Andrew Luck
 

Wearing wraparound shades and his typical suit, Colts owner Jim Irsay took the Regent Street stage and exhorted London fans to root for "the Horseshoe" during the next day's International Series game against the Jaguars.

While promoting his team, he also lauded his franchise quarterback, Andrew Luck.

Jim Irsay

"We're just trying to get him surrounded with the right guys," Irsay said. "We really think we have a chance to bring a Lombardi -- two or more -- with him."

The guys around Luck right now, however, are deficient. Take him away, and the Colts may have the worst roster in the league.

Though the Colts (2-3) have a shot to win the AFC South -- considering the Texans are missing the best defensive player in the league, the Jaguars are a young team still learning to win and the Titans had the worst record in the league last year -- they are way too incomplete a team to accomplish Irsay's vision of a couple of Super Bowl titles.

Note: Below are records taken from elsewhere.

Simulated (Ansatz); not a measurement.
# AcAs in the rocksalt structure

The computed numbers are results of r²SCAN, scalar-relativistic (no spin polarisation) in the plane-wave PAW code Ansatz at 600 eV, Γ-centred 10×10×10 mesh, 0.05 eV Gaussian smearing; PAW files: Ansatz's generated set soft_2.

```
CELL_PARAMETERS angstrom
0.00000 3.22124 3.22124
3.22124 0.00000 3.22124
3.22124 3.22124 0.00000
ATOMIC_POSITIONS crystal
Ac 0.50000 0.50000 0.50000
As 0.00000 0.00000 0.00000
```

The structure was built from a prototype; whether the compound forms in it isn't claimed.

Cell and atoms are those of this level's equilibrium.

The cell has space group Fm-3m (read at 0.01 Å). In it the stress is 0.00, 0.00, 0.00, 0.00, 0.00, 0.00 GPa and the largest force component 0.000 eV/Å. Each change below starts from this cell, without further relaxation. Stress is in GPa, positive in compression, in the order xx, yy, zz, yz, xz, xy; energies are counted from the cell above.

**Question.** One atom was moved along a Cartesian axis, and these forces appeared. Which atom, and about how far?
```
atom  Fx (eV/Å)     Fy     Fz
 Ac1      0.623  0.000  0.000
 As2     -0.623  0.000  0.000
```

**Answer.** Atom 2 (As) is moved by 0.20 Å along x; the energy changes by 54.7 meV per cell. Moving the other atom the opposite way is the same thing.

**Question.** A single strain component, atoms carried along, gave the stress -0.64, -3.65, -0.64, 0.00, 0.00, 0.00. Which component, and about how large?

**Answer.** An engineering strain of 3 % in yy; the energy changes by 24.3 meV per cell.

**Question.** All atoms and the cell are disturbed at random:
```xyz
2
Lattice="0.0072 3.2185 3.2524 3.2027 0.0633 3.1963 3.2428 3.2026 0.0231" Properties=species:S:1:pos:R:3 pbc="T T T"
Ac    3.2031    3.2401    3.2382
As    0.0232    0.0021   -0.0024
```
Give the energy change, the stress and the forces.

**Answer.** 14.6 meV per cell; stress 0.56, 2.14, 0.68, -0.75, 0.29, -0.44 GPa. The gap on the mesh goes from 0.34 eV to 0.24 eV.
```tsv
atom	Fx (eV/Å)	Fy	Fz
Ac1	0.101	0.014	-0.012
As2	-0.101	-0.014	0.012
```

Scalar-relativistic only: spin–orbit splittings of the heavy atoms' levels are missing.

It's staggering to think this team reached the AFC Championship Game two years ago because the roster has so many holes. Poor decisions in assembling the team -- particularly in the draft, the best way to build a championship contender -- have left Indianapolis a mess:

  • After selecting Luck first overall in 2012, only two players remain on the Colts roster from the 2013 and 2014 NFL Drafts combined. Though trading their second-round pick in 2013 for cornerback Vontae Davis was a shrewd move, the rest of the 2013 draft was a complete wash. No one else is on the active Colts roster.
  • Their 2013 first-round pick, Bjorn Werner, who was drafted one pick before Vikings cornerback Xavier Rhodes and three picks before Texans wide receiver DeAndre Hopkins, was out of football after just three years. Third-round pick Hugh Thornton is on injured reserve, but he had lost his starting job at guard anyway.
  • The Colts surrendered their first-round pick in the 2014 draft by making one of the worst trades in recent NFL history. They traded that selection to the Browns for running back Trent Richardson, who averaged 3.1 yards per carry and rushed for 33.7 a contest in his 20 games for Indianapolis before getting released.
  • Only three other players from the 2014 draft are still playing in the NFL, and just two of them, guard Jack Mewhort and wide receiver Donte Moncrief, play for the Colts.
  • The Colts' 2015 draft has provided some depth but no stars. Of the players drafted in the first three rounds, only wide receiver Phillip Dorsett has started a game for Indianapolis this season.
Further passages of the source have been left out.